Nazoranai, self-titled, Editions Mego / Ideologic Organ, CD SOMA009 (2012)

No sooner had I heard of Keiji Haino’s revival of Fushitsusha and his Fushitsusha-for-foreigners band featuring Jim O’Rourke and Oren Ambarchi with their album “Imikuzushi” than news loomed ominously on the far distant horizon that the Dark Overlord had yet another Fushitsusha-like project called Nazoranai boasting Stephen O’Malley on bass and Oren Ambarchi on drums! Before we all endanger ourselves running for the fire exits in terror at the thought of the sheer volumes of sonic blackness and heaviness we presume will billow out of the speakers and surely engulf the entire universe in one dark drone blast, I must advise anything where Keiji Haino headlines is completely under his dominance and all others, even SOMA himself, have to bow to Haino-san’ s austere musical and artistic philosophy, evident in the near-existential titles of the four tracks, the gatefold sleeve layouts and the album artwork. So, no booming bass drones along with Haino’s agonised screams which may be a good thing for the continued existence of the planet – but then, a bad thing in a sense, no?

In truth, this self-titled debut plays like a typical Fushitsusha / Haino album: the dark one sticks to guitaring throughout (so no fiddling with a theremin or DJ-ing which would have provided some variety) and SOMA and Ambarchi are content to be backing men almost interchangeable with other backing men who have served Haino in the past. At least the bass can be heard clearly on this recording and SOMA and Ambarchi have an intuitive understanding of one another’s strengths so they play as a tight unit on their own, allowing Haino to soar high above with the flimsiest of connections to Planet Earth. This makes for a very heavy and intense recording.
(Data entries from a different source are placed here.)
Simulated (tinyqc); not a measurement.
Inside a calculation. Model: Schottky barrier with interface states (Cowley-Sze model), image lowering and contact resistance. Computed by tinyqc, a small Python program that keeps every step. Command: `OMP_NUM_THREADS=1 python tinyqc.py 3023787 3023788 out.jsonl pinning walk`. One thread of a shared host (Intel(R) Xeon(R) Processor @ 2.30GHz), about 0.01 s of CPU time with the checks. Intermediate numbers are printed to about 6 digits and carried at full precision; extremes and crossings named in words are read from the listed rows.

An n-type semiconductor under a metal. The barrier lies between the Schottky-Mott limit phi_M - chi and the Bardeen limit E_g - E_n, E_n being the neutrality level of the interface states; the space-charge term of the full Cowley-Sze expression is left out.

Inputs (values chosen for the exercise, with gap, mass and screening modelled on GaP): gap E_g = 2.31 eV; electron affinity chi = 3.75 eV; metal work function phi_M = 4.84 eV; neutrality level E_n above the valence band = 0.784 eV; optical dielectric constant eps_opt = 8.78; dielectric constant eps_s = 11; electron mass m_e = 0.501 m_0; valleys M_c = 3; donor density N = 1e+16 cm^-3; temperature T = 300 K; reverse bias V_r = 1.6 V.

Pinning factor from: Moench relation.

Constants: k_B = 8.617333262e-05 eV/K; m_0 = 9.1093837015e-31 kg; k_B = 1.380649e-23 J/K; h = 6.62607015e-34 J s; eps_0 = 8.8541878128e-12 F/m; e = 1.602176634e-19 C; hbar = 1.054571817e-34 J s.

The surprise is that the album is not more thunderous than it is – there is plenty of black space and the mood is very deep so the potential is there – but the musicians had other things in mind for this release. The third track can be very repetitive and intense to almost breaking point and the first and fourth pieces have very sparse and quiet introductions. The second track begins very noisily before turning into a slinky mood piece enhanced by SOMA’s bass which at times vies for more attention than Haino’s playing does.

Overall this is a gripping and sometimes quite terrifying album in its deep black silences and its severe artistry. Ambarchi keeps the drumming basic  and tense and SOMA demonstrates his skill at low-end melodic understatement while Haino … basically does Haino.